The Impact of Family Co-residence and Childcare on Children’s Cognitive Skill

Faculty
Haizheng Li
Team Members
Lanfang Deng, Zhiqiang Li
About This Project

Do young children develop improved cognitive ability (reasoning, learning, remembering, for example) when living in a household with both grandparents and parents? And what role does assigning childcare responsibility (grandmother vs. father, or all adults) play in the ability to learn?

Haizheng Li at Georgia Tech’s School of Economics, and two co-authors, investigated the impact of multigenerational family co-residence and shared childcare responsibility on a child’s cognitive development.

Professor Haizheng LiThe researchers used data from China, where it is not uncommon for three generations to live under the same roof, especially in rural regions. The empirical analysis finds that the children living in the multigenerational family generally perform better in their cognitive tests after controlling for other factors (i.e., from the 50th to 66th percentile in the distribution of the test scores), compared with the peers living in parent-only families.

And this result holds only for elementary school children, but not for middle school children. However, the children who lived only with their parents and children who lived only with their grandparents (the left-behind children) did not show a significant difference in their cognitive performance.

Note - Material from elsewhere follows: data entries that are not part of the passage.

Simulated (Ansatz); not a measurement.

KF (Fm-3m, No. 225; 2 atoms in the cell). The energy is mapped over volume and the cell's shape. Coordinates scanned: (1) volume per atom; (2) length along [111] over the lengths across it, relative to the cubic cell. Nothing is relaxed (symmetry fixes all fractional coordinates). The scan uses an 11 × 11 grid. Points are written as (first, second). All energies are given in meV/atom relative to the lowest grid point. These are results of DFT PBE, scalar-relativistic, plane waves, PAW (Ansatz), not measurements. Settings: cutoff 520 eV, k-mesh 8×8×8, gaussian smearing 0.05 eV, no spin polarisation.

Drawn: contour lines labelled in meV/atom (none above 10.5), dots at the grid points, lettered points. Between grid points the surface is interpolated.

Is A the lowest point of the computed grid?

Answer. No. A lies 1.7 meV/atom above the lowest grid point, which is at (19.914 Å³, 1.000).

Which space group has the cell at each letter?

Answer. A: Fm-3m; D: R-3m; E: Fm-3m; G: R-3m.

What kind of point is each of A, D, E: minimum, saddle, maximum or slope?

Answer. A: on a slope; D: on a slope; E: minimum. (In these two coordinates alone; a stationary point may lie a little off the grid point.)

Moreover, the effect of family environment on learning differed between boys and girls; this confirmed previous studies suggesting that girls and boys have different degrees of emotional closeness to, and different tendencies to seek help from, their grandparents.

Family economics undoubtedly influences a child's cognitive development. The phrase “left-behind children” refers to those whose parents have moved away to find better jobs, leaving other family members to take care of the child, sometimes for years. Co-authors of this study are Lanfang Deng, at Hunan University in China and Zhiqiang Liu at State University of New York at Buffalo.